The Official Cash Rate (OCR) has been increased by the Reserve Bank by 0.25% pa from a record low (the lowest it's effect been).

But the sky is not falling like some chicken little’s in the media would have you believe.
Reason 1: Back in 2011, the OCR was reduced by 0.50% pa to provide economic stimulus after the earthquakes in Christchurch. The Reserve Bank has recently noted they want to remove that stimulus, so we’ve done alright really.

Reason 2: The OCR only affects the floating home loan interest rate and the short term fixed rates (think 6 and 12 months). The longer fixed rates are funded in an entirely different way so won’t be impacted by the news today.

On another note, the Kiwi Dollar is flying higher than ever while the Global economy seems to be continuing to floundering a little. This is evidenced by the Chinese Government’s announcement to spend the equivalent of $170 Billion NZD on redeveloping the shanty towns as the Government promotes urbanisation as an engine of growth.

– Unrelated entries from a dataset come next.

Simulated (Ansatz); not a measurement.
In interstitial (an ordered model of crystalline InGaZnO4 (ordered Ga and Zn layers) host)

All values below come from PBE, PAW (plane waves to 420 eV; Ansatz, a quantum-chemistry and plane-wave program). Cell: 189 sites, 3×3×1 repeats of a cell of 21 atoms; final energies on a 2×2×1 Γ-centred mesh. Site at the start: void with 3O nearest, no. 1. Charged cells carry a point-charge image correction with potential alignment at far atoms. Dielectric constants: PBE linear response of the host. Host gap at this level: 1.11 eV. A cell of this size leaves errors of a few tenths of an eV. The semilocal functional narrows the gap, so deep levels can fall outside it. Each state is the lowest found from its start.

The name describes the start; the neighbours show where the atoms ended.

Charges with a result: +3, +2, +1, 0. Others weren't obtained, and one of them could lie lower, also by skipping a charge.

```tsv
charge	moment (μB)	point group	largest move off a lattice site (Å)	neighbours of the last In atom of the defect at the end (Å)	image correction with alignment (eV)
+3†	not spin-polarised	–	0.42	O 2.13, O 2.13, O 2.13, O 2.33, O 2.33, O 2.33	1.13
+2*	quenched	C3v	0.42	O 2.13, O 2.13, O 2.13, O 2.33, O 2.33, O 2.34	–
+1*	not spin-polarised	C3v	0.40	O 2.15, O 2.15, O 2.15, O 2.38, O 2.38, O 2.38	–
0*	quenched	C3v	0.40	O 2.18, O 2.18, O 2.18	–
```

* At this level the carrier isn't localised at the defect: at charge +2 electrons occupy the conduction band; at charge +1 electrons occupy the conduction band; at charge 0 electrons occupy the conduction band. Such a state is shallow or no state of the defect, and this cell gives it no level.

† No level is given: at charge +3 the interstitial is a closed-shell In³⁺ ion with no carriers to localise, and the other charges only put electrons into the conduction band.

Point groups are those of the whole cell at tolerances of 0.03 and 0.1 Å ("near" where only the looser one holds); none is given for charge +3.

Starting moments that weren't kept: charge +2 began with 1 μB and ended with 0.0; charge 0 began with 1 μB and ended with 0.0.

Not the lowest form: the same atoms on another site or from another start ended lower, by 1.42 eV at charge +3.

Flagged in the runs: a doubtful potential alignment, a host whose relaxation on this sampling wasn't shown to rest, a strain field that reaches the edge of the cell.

There have also been several articles recently about the new Sum Insured House Insurance policies. We can’t reiterate enough that the onus is now on you, rather than the insurer, to ensure the sum insured is appropriate to cover the worst case situation that could occur.

We always design loan structures to everyone personal tastes and cash flow, but a good bet currently would be a 3 year fixed rate in the low 6’s. Almost as low as the current floating rate, but protected against any future OCR increases.